Restructuring in the electric utility industry: old and new paradigms.

AuthorCollier, Steven E.

To undestand the potential future courses of the electric utility industry, one must understand the traditioonal industry paradigm and the reasons for the collapse of this paradigm. Mr. Collier then discusses the formulation of a new industry paradigm based on competition for retail customers, resources and return for investors.

Summary

The electric utility industry began in the late 1870s, and was characterized by rapid technological development. The industry was essentially technically mature by the early 1900s, and operated within a constant and stable paradigm for some sixty years into the 1970s. That longstanding paradigm involved a regulated, monopoly structure with sustained growth and significant economies of scale. Utilities operated essentially as organizational islands, serving their own loads with their own resources. However, a dramatic paradigm shift is occurring as a result of a series of disruptions and changes in the industry in the 1970s and the 1980s.

A long-time, stable, growth industry went through a period of disruption and regulation in the 1970s and 1980s. Now the industry is restructuring as competition becomes the order of the day. Not only has the old paradigm largely crumbled, one or more new paradigms are forming. This is causing profound restructuring in the industry at large and in individual utility companies. The new paradigms involve increased competition in retail markets, resource markets and investment markets. An increasingly complex business environment is affecting all aspects of utility operations. New approaches are required for planning, financing, operations, service and pricing. New objectives must be met, including better anticipation and satisfaction on the customer's side of the meter, acquisition of the best and most flexible resources, and reorganization of the management and even the ownership of utility companies.
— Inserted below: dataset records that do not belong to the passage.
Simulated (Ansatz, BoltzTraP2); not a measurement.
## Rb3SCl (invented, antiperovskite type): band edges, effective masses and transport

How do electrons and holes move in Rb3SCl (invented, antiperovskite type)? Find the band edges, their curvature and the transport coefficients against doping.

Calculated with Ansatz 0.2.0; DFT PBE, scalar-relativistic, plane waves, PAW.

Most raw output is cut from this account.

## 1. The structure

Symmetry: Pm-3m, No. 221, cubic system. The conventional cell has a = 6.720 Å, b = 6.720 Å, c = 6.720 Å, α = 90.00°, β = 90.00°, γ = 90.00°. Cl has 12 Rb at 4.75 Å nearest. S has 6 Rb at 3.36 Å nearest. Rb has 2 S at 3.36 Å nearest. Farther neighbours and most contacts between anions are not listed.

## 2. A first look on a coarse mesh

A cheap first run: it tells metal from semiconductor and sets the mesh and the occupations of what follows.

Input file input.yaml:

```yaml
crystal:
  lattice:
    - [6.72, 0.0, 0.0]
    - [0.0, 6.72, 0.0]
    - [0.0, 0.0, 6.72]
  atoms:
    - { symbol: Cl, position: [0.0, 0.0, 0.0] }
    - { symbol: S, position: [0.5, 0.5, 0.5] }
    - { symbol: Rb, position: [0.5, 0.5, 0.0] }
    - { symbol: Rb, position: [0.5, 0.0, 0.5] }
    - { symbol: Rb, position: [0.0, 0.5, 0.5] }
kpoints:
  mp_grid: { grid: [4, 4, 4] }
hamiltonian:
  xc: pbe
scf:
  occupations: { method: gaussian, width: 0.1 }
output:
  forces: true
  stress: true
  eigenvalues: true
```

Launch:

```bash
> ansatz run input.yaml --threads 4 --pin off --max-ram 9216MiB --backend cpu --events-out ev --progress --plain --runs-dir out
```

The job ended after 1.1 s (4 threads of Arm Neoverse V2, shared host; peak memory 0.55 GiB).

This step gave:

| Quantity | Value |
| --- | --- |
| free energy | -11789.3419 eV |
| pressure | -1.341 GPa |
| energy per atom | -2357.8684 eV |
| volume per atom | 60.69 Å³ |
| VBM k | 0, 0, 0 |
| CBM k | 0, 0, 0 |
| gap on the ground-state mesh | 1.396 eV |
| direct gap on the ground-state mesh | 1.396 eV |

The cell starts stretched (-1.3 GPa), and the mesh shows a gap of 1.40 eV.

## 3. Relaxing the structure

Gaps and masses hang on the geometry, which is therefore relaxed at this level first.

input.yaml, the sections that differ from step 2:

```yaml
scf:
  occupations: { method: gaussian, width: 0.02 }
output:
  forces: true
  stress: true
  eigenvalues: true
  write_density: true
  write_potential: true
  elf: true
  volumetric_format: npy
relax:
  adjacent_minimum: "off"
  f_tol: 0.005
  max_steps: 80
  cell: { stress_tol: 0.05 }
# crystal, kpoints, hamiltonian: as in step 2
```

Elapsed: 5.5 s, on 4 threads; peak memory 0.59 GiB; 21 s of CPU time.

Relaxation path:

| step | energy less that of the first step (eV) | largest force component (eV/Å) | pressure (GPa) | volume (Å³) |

Understanding the Old Paradigm

A Period of Technological Development

The first significant electric experiments began in Europe in the 1730s, and the first practical applications began to be invented in the early 1800s. By the mid 1800s rotating dynamos were being demonstrated, and arc lighting was being used in industries. The first commercial electric utility in the United States began with arc lighting service in downtown San Francisco in 1879 at the California Electric Light Company.

About this same time, Thomas Edison perfected the incandescent light bulb. Within three years he had the Pearl Street Station providing reliable lighting service in downtown New York City. According to his journals, much of Edison's motivation to develop commercial electric service stemmed from dissatisfaction with the service he had received from the gas company!

A period of rapid technological development followed these initial events. By the turn of the century, there were some 3,000 electric utility companies. Self generation by industry accounted for about sixty percent of the installed capacity in the country and about forty-eight percent of annual energy production. Central station power was the prevailing technological paradigm by the 1920s. The industry was essentially mature technologically by this time, and several decades of sustained growth followed.

The Regulated Monopoly Structure

Samuel Insull was a key figure in the development of the most important industry paradigm. He can properly be deemed the founder of the investor-owned, regulated monopoly structure of the industry. Having begun in the industry as part of the Edison team, a falling out resulted in his relocation to Chicago where he formed the Chicago Edison Company. By 1929 his electric utility holding company empire controlled some 65 utilities in 13 states. His electric utility holding companies, along with others, were major contributing factors to the stock market crash of 1929.

Electric utilities formed as monopolies from the very start. The investment intensive nature of the business precluded proliferation of competitors. The possible abuse of these developing monopolies was a public policy concern. Monopolies might gouge on price, and would not always provide adequate service to every customer. On the other hand, Insull and other industry leaders were equally concerned that they not have to face profit eroding competition.

Insull led in the...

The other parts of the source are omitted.